Search code examples
pythondjangoelasticsearchdjango-haystack

Rebuild_index does not update new items Haystack Elasticsearch Django


Have been looking around for this solution but can't find anything. I have just started using Haystack == 2.6.1 and am using Elasticsearch==2.4.1 and Elasticsearch server 2.4.6. I was able to perform searches and get results after following haystack's getting started. After I run

python manage.py rebuild_index

It worked the first time because like I said I was able to perform searches. But then I added 3 entries to my db and tried to rebuild and/or update the index. But now I see this:

RuntimeWarning: DateTimeField Order.dateEntered received a naive datetime (2017-11-11 16:07:54.324473) while time zone support is active.
  RuntimeWarning)
Indexing 32 orders
GET /haystack/_mapping [status:404 request:0.004s]

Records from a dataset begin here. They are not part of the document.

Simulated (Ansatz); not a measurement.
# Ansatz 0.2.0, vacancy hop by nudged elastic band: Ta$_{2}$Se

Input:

And so when I search I still do not see my new entries. I now have 35 orders (it indexed only 32) and I'm seeing this 404 response for GET /haystack/_mapping. Sorry I am new so some of the questions may seem silly:

  1. What is haystack expecting to GET; I have a local server running for elasticsearch but is there supposed to be a haystack server as well?
  2. Would haystack fail to index new items due to the naive datetime WARNING?
  3. And do I have to restart the elasticsearch server each time I add new items to the database?

UPDATE: In the morning I restarted the elasticsearch server and reran python manage.py rebuild_index and then it captured all 35 in the indexing process! BUT I tried adding an entry again and rerunning it and it still only indexes the 35 items - now I have 36 so it should be indexing 36 items.


Solution

  • It turns out that :

    RuntimeWarning: DateTimeField Order.dateEntered received a naive datetime (2017-11-11 16:07:54.324473) while time zone support is active.
      RuntimeWarning)
    

    was the issue. In search_index.py it updates based on the index_queryset function. From the 'Getting Started' documentation index_queryset should look like this:

    def index_queryset(self, using=None):
        """Used when the entire index for model is updated."""
        return self.get_model().objects.filter(pub_date__lte=datetime.datetime.now())
    

    But since pub_date was either not the right timezone or because it was a naive format rebuild_index was not pulling the most up-to-date items. So I used the django.utils timezone date:

    from django.utils import timezone
    
    def index_queryset(self, using=None):
        """Used when the entire index for model is updated."""
        return self.get_model().objects.filter(pub_date__lte=timezone.now())